Coleman Small Business Lending Podcast

Coleman Small Business Lending Podcast


Episode 17 -- Michael Carter, Founder and CEO of BizEquity

March 28, 2016

March 28, 2016

By Bob Coleman
Editor, Main Street Monday

Episode 17 -- Michael Carter, Founder and CEO of BizEquity

Mike Carter has over 15 years experience in enterprise software and technology services. He’s founded three software companies. Mike was chief marketing officer of a publicly traded billion dollar Internet company and has been called one of the top 100 people globally in Fin-tech.

Bob Coleman: Around 98 percent of all small business owners do not know what the value of their business is despite the fact that it typically is the largest, single asset in their foundation for retirement. Michael Carter, CEO, BizEquity. That’s an alarming statistic, isn’t it?

Michael Carter: Yeah, absolutely, Bob.

Bob Coleman: Tell me what you do. What do you offer to that small business, that Main Street entrepreneur that gets that number down from 98 percent to a more reasonable level?

Michael Carter:  We offer a better, faster, and cheaper way to find out that knowledge. And if you think about it and we make this analogy an awful lot is the old way 10 years ago, 12 years ago to figure out what your home was worth you had to get an appraiser to come into your house, you would take a couple of weeks to schedule that, you’d have to wait for the person to tour your house, then you’d have to wait a week or two to get an appraisal from the appraiser on the biggest asset for consumers which is their home.

Now the biggest asset for business owners is their business and before us there wasn’t a Zillow type of an approach to do it, so I always make that analogy because I think it’s a clean one. The old way to value your home was offline, time-intensive, and expensive. Similarly the old way to value your business was the same thing and like Zillow and Realtor.com ushered in a whole new way to do it using big data, the earliest users I think of big data where it was really Zillow in the states and Zoopla in the United Kingdom in the real estate market. We’re doing the same thing but for business valuations and we’re doing that for the business owner. But we’re delivering it through this network of advisors that include your local community banker, your wealth advisor, your insurance agent, your trust and estates counselor or your business coach, so that’s what we do.
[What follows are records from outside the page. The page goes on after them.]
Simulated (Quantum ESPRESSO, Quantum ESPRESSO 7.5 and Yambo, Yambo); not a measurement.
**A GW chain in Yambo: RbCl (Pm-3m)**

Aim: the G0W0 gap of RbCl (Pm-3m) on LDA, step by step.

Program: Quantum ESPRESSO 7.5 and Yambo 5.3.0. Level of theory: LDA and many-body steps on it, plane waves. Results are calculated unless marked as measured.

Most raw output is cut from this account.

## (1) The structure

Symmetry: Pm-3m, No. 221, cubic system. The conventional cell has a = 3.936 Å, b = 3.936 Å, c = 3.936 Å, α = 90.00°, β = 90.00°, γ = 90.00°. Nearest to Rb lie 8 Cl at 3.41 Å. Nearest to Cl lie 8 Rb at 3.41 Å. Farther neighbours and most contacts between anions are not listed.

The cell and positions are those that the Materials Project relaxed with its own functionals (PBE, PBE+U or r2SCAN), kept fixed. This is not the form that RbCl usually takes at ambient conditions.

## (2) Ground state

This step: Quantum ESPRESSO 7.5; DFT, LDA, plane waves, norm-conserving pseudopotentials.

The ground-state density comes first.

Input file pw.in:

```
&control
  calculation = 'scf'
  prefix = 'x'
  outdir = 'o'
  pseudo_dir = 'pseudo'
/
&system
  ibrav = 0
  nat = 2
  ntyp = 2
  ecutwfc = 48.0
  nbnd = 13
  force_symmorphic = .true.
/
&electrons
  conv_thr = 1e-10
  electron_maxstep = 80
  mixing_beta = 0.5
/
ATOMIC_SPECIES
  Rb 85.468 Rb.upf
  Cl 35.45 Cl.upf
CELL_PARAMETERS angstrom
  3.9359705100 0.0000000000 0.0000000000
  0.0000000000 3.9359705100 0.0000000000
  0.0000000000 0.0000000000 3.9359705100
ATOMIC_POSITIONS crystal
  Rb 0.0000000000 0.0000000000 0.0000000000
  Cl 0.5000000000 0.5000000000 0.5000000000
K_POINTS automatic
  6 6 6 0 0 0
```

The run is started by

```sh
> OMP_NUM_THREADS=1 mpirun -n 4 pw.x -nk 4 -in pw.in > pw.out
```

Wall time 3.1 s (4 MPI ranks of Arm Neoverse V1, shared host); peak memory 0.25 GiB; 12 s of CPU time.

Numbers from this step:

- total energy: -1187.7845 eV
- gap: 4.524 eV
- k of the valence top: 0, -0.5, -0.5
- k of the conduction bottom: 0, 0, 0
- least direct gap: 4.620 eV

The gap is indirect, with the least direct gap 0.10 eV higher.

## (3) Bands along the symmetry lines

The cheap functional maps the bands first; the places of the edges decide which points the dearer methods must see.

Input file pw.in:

Bob Coleman: Well, you learn something new every day. Zoopla, is that in the UK? I’ve never heard that before. Is that the UK equivalent of Zillow?

Michael Carter: We have an office in London, Bob, so if you say Zillow you get these blank stares. And a very close friend of mine and our investor, when I would go to these meetings with him in London when we were first launching the office there he would say Mike, these US-centric companies and I’d say what do you mean? He goes your Zillow is our Zoopla. I said, okay, note to self.

Bob Coleman: Now I know what my house is worth sort of.

Michael Carter: Yeah.

Bob Coleman: My neighbor sells it down the street, it’s being listed, so that’s a fairly easy metric. Mike, I run a dry cleaner, next door is a pizza shop and then maybe down the street is a car dealership or a Firestone tire dealership, so I don’t have a sense of what my business is worth. So you said big data, how do you bring all this together to separate those three different type of entities?

Michael Carter: Yeah, awesome question. So we constantly – we do something called machine learning which is a fancy way to say that we constantly scrape anonymized private company information that’s made public and that can become in certain states it’s mandatory when a company sells over a certain size, that some of that information is known. But there’s also loads of different databases that exist that professional, offline, independent business appraiser’s use and those databa...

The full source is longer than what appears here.